One of the things I listed on the recent wish-list of "taxes" features I want to support in LibQ is multi-user compatibility. What exactly is meant by that? Well, literally, it means the ability to share a single computer with multiple people, and not step on the toes of others.
In practice, it comes down to a game of permissions. In a typical multi-user system (unlike DOS, Windows 1.0-3.1, and Windows 9x, which were fundamentally single-user systems), disk resources are divided among the different users of the computer. Typically there will be one or more administrators, which have access to everything, and a number of individual users, who only have access to a portion of the disk.

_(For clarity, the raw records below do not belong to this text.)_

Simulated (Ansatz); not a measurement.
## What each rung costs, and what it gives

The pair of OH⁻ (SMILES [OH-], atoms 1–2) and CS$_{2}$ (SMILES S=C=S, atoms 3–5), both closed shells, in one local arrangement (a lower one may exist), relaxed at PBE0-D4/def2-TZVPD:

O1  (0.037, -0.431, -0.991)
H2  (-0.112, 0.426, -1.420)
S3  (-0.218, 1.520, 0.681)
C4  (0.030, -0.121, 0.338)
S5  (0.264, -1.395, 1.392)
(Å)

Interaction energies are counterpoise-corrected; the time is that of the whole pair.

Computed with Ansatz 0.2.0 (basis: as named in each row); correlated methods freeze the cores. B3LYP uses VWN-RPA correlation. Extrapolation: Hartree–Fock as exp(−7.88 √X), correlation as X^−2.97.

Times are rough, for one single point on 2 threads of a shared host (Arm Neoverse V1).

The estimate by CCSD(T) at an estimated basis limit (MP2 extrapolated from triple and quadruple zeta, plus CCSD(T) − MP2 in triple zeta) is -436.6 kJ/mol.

In a strict multi-user system like Unix, individual users can only write to files and directories in their partition, called their home directory on Unix (while Windows NT doesn't really promote this idea by name, there is in fact a perfect analog to the home directory). Everything outside this home directory is likely to be read-only, and some of it (system directories, other users' home directories, etc.) may not even be readable to the individual users at all. Each user potentially has access to different directories than other users (this is always the case with home directories, but it may apply to things outside the home directories, as well).
To Unix users and programmers, this system is ancient, as Unix was designed (and operated) this way from day one. However, to Windows users, this is a fairly new concept. As mentioned, DOS, 16-bit Windows, and Windows 9x do not really have the concept of user isolation. Contrary to what most Slashdotters will swear, Windows NT was designed from the beginning to support user isolation; however, NT 3.1-4.0 (3.1 was the first version; it was called 3.1 because its interface was based on the Windows 3.1 shell) were primarily used (on home computers) by hardcore nerds, while Windows 2000 won over the casual geeks, and it wasn't until Windows XP (back in 2001) that the technophobic end user installed NT on their home computer. The end result of this is that, even today, programs that do not work on multi-user systems plague the NT platform, and this is the reason so many NT users run as administrator today.
Where I'm going with this topic is this: learn to write multi-user compatible programs; it is not a useless skill. If you plan to write Unix programs, you're going to have to learn; but even if you're just a Windows coder, it would save people like me a considerable amount of pain if you would still learn how to write programs that play nice.